From e462a2ec0e72e3d7079fb4fdd909160448044b4d Mon Sep 17 00:00:00 2001
From: edopao <edoardo.paone@cscs.ch>
Date: Fri, 2 Feb 2024 16:35:41 +0100
Subject: [PATCH] feat[next][dace]: Add support for lift expressions in
 neighbor reductions (no unrolling) (#1431)
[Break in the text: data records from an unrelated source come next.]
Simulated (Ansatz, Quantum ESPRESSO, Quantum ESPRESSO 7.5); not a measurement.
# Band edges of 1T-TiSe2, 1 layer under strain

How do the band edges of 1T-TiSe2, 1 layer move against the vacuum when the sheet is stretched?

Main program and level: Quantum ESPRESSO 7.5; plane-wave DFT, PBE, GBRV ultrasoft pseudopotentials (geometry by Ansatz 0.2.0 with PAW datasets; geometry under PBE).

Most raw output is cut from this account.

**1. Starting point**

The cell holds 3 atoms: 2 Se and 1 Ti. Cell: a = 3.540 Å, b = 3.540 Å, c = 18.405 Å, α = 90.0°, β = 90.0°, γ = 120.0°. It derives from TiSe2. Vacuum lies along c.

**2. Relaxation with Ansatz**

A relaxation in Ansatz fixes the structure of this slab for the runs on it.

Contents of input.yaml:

Baseline dace backend forced unroll of neighbor reductions, in the ITIR pass, in order to eliminate all lift expressions. This PR adds support for lowering of lift expressions in neighbor reductions, thus avoiding the need to unroll reduce expressions. The result is a more compact SDFG, which leaves to the optimization backend the option of unrolling neighbor reductions.
---
 .../runners/dace_iterator/__init__.py         |  20 +-
 .../runners/dace_iterator/itir_to_sdfg.py     |  29 ++-
 .../runners/dace_iterator/itir_to_tasklet.py  | 224 ++++++++++++++----
 3 files changed, 205 insertions(+), 68 deletions(-)

diff --git a/src/gt4py/next/program_processors/runners/dace_iterator/__init__.py b/src/gt4py/next/program_processors/runners/dace_iterator/__init__.py
index 2e9a66c435..fa28793187 100644
--- a/src/gt4py/next/program_processors/runners/dace_iterator/__init__.py
+++ b/src/gt4py/next/program_processors/runners/dace_iterator/__init__.py
@@ -69,28 +69,16 @@ def preprocess_program(
     program: itir.FencilDefinition,
     offset_provider: Mapping[str, Any],
     lift_mode: itir_transforms.LiftMode,
+    unroll_reduce: bool = False,
 ):
-    node = itir_transforms.apply_common_transforms(
+    return itir_transforms.apply_common_transforms(
         program,
         common_subexpression_elimination=False,
+        force_inline_lambda_args=True,
         lift_mode=lift_mode,
         offset_provider=offset_provider,
-        unroll_reduce=False,
+        unroll_reduce=unroll_reduce,
     )
-    # If we don't unroll, there may be lifts left in the itir which can't be lowered to SDFG.
-    # In this case, just retry with unrolled reductions.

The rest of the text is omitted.